About 3,790 new jobs have been created in Swansea through projects supported by EU funding between 2007-2013, according to Welsh Government statistics.
While some in the city are concerned about what will happen when that cash is no longer available, others believe people will ultimately be better off.
Leave voter Tim Jones, 50, owns a sweet shop in Swansea Market, he said things had been much quieter in the city centre since the EU referendum in June.
"I initially voted to leave, but Europe are not going to let us go easily," he said.
"They are going to make it hard for us and make an example of us.
"But, on a more positive note, if the pound is weak we can export products more."
David Evanson, 61, voted remain. He is disappointed with the outcome and thinks Wales will be worse off.
"Leaving the EU will not help people round here," he said.
"It will do more stuff for England than for us. You look around Swansea, if we were still in the EU it would help us with money for projects.
"I think probably the Boulevard Project [a project to improve links between the centre of Swansea and its waterfront] won't happen now.
"I'm definitely worried about the future."
Della Thomas, of Marr Harris cheese stall, said there had been a lot of scaremongering about rising prices after Brexit but she thinks people will be better off.
"We want to leave as soon as possible to get on with our lives," she said.
"I think it is great for the country to regain our independence and stand up to other countries."
"Over the years it definitely will mean more people will appreciate what we have got in our own country and see what's on offer."
She said leaving the EU would mean people would eat seasonal produce and not "strawberries in winter".
Fifth generation family butcher Stuart Colley, 38, who did not vote in the referendum, wants some clarity over what will happen next.

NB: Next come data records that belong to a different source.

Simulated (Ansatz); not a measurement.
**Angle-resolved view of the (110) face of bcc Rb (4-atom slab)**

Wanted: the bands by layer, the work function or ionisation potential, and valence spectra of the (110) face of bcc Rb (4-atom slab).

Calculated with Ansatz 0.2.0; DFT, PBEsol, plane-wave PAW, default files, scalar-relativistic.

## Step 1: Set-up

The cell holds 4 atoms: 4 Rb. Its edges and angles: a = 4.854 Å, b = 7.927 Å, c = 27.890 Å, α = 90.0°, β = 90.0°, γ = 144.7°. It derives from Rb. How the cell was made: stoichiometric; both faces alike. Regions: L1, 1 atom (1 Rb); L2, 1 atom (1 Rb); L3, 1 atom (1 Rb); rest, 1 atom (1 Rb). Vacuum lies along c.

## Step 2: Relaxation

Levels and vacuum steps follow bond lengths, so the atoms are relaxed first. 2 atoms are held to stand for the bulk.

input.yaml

"Politicians are trying to say it's going to benefit us because the money we put into it, but they are not saying how much we are going to be better off by when we come out, and what it will be spent on," said the owner of Abrahams and Family butchers.
"It is all very confusing, I think it is going to benefit the politicians and not the people.
"I just want it to be fair."
Tanya Swistun, of Penclawdd Cockles and Laverbread stall, said: "I still want to leave, I don't know anything about it.
"We won't know what it means until we are not in it."
Her mum, a cockle picker, voted to leave via postal vote ahead of 23 June, but died before the outcome of the vote was known.
"She sent her vote off by post but did not live long enough to see the result - she would have been pleased."